[DRBD-user] DRBD tweaks

Thu May 27 21:40:19 CEST 2004

/ 2004-05-27 13:45:30 -0500
\ Roy Bixler:
> We have been using DRBD for close to a year now and it has been working well 
> for us.  However, recently a couple of messages have appeared in the log and 
> I'm not sure of their severity or of the best way of remedying them.  We use 
> Linux 2.4.26 kernel, DRBD 0.6.12 and the ext3 filesystem on a Debian Woody 
> system.
> 
> First, intermittently (a week or so apart), I saw the following message:
> 
> drbd0: [kjournald/982] sock_sendmsg time expired, ko = 4294967295

this happens if for the duration of one "timeout" (typically 6 seconds)
drbd cannot get one data block (typically 4K) through on its data
socket, but the drbd ping packets on the meta socket are still answered
in time.

this means that sometimes your network or nodes (maybe memory?)
are really busy.

the ko count is reset with each new data block,
and decremented with each drbd ping packet.
if ko count hits zero, connection is dropped (and NOT reestablished!)
to reconnect, you have to "/etc/init.d/drbd reconnect <resource_name>"
the default of ko count is zero, so it will wrap around at the first
ping to 1<<32 -1 == 4294967295 which effectively disables it;
you still see the warnings about it in the kernel log, so you know that
there probably is something wrong.
to enable the connection drop -> Standalone, give ko-count in the net
section some not too small positive value.

> Today, I saw this message:
> 
> drbd0: transferlog too small!!
> 
> I believe this involves setting the "tl-size" parameter.  How serious is this?  

you risk strict write ordering.
violation is not very likely, but you risk it.

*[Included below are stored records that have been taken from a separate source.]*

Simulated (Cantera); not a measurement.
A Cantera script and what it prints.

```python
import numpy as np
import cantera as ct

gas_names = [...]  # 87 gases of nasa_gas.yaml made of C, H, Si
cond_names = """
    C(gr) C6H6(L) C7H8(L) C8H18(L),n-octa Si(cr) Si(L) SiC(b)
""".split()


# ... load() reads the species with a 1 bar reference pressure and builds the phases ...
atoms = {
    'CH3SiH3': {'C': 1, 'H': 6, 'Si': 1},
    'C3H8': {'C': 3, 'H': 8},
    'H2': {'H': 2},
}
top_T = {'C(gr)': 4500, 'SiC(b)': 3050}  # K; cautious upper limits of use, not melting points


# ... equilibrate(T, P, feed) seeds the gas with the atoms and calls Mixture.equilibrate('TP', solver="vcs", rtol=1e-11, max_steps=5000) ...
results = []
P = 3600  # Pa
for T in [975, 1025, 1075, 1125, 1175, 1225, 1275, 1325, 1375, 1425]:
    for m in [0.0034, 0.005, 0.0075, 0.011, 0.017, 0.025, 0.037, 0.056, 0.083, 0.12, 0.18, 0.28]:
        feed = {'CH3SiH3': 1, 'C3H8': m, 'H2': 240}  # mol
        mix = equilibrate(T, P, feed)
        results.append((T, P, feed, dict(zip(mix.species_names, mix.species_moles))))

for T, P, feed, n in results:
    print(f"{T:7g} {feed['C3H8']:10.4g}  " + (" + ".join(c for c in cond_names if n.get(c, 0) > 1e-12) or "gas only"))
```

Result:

> What would be the best way to change this on both nodes?  For example, would 
> a procedure like the following work?  (Would it be overkill?)
> 
> a) change "tl-size" on secondary
> b) do /etc/init.d/drbd reconnect
> c) fail over to secondary
> d) change "tl-size" on former primary
> e) repeat step b
> f) fail back to original primary

you don't need to failover.
just edit the config file(s) [1] for increased tl-size,
and afterwards do
 /etc/init.d/drbd reconnect
on both nodes. you will see a couple of very fast SyncQuick's 

> Another thing is that I am running protocol B and I understand that protocol C 
> is preferred.  I assume the only way to safely switch protocols is to take 
> down the entire cluster, make the change and bring it back up again.

you can
 a) edit the conf files [1] for proto C # which will not have any effect yet.
 b) stop all drbds which currently are in Secondary state
 c) then do /etc/init.d/drbd reconnect for those in Primary state,
 d) start all drbds stopped in b)

if you have all primary on the same node,
b-d simplifies to 
 on Secondary: drbd stop
 on Primary:   drbd reconnect
 on Secondary: drbd start

	Lars Ellenberg

[1]
  you can edit a copy fist,
  and drbd --config drbd.conf.new checkconfig
  to be sure you did not make something stupid...